I'm trying to use rvest
package for web scraping an website.
This link will be used as an example: https://www.globalinnovationindex.org/analysis-indicator
The objective is to scrape the tables from all years (select id="ctl29_lstYear") and all indexes (select id="ctl29_lstIndex"). I already have a chunk that scrape and format thoose tables and turn them into lists (and yes... they are not an html <table>
), but I can't use follow_link()
or set_values()
to navigate through the options of years and indexes, and scrape them all.
Let's use a single pair of "options" for this example (year="2013" and index=" Innovation Efficiency Ratio"):
So, I've looked at the rvest::set_values()

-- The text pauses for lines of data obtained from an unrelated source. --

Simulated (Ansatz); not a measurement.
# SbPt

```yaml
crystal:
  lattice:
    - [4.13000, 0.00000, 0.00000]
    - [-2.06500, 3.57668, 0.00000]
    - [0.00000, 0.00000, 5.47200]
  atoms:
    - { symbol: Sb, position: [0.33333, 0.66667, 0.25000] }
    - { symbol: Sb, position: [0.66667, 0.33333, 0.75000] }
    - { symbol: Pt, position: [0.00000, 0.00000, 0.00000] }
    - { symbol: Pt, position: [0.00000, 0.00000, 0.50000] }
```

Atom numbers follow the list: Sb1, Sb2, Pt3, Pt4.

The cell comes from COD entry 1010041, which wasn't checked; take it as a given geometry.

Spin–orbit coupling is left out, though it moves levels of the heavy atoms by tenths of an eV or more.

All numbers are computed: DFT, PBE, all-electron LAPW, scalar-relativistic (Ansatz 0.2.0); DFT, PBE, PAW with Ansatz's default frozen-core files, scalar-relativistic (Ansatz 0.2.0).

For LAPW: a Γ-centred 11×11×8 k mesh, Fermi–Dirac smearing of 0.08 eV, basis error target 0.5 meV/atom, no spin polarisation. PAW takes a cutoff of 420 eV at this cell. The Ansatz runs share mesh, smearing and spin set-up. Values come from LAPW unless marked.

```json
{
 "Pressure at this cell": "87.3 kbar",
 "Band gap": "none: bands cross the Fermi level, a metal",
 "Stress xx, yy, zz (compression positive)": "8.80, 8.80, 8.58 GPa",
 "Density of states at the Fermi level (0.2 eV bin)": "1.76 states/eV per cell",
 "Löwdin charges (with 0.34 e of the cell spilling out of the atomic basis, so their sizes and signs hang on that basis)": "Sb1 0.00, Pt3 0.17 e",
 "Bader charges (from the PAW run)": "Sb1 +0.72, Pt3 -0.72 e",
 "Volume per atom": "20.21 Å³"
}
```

documentation and I found this example:
search <- html_form(read_html("http://www.google.com"))[[1]]
set_values(search, q = "My little pony")
And then I tried this:
> session<-html_form(read_html("https://www.globalinnovationindex.org/analysis-indicator"))[[1]]
> set_values(session,list(ctl29$lstYear = "2013",ctl29$lstIndex="Innovation Efficiency Ratio"))
Error: unexpected '=' in "set_values(session,list(ctl29$lstYear ="
Why it was unexpected the '=' after the name of the fields that I want to modify? Do the set_values()
is the best option for this kind of problem?